A council’s deputy leader has left his role following a two-year investigation by a local newspaper editor.
Councillor Roger Hickford, who was second in command at Cambridgeshire County Council, tendered his resignation after a probe by John Elworthy into his acquisition of a house and a nine-acre farm tenancy from the authority’s own estate.
John’s investigation revealed that although Mr Hickford had declared his tenancy on the members register of interests, only a handful of colleagues were aware of it.
Mr Hickford resigned late last Friday evening ahead of an auditors’ report into the issue.
John, who is editor of three Archant titles in Cambridgeshire including the Cambs Times, revealed much of the previously unexplained and unexplored background to the tenancy during his investigation.
His first story appeared as part of a 1,000-word exclusive in January 2019, and he followed this up with other stories challenging the decision to give Mr Hickford the tenancy.
The issue came to light when a council committee was asked to approve £183,000 worth of investment into the farmhouse, extend the tenant’s tenancy from five to 15 years, and offer a rent abatement until the works were completed.
The council ordered an internal inquiry, although Mr Hickford’s lawyers had argued over its early findings.
However, last week he announced he had left the farmhouse, quit as a councillor, resigned as deputy leader of the Conservative-controlled council and left the area.
John said: “The fall-out has been remarkable. A whistle-blower came forward with evidence and that helped, but for legal reasons we were unable to reveal all of it at the time. That will, of course, now change.
“Fundamentally it seemed to me something was not right and like a dog with a bone I stuck with it and refused to let go.”
John thanked Archant investigations editor Tom Bristow and to managing editor Tim Williams “for their support, encouragement, guidance and providing a shoulder to lean on”. during his investigation.
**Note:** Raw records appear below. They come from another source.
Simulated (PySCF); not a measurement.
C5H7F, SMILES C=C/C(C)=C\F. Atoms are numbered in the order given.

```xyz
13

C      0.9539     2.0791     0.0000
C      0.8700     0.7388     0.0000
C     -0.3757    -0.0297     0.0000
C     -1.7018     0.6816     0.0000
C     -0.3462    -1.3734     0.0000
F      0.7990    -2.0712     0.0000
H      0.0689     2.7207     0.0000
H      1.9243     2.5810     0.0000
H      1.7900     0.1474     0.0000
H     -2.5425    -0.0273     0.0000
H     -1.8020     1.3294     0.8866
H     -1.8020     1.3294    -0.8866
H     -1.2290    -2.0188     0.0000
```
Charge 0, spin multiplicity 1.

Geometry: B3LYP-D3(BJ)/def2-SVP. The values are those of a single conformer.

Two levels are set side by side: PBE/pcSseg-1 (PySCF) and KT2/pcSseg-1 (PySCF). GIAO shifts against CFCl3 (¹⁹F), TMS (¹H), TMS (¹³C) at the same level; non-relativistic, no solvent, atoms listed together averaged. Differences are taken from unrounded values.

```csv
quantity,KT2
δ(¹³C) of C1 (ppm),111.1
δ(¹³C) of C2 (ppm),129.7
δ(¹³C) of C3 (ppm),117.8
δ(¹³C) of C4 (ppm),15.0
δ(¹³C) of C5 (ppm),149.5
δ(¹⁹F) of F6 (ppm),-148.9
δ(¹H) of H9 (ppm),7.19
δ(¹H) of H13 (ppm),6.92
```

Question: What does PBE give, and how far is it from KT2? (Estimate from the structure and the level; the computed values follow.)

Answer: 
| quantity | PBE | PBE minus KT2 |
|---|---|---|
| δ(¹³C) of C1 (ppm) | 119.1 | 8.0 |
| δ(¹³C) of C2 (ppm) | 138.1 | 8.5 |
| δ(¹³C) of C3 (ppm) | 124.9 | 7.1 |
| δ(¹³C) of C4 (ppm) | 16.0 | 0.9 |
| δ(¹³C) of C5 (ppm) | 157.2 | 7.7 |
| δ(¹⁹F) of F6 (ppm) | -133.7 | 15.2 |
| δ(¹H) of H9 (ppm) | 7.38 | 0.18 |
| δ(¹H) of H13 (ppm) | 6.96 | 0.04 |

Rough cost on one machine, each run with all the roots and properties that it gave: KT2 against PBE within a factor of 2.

A previous investigation into the same council led to the authority acknowledging fraud within a council subsidised community transport group.
John said: “There are similarities. Both resulted in major internal inquiries, both audit reports came to around 450 pages, both resulted in legal challenges to the paper, and both ended up costing huge sums of public money to investigate. And in both instances, heads rolled.”
Mr Hickford did not respond to calls from the Times for a comment.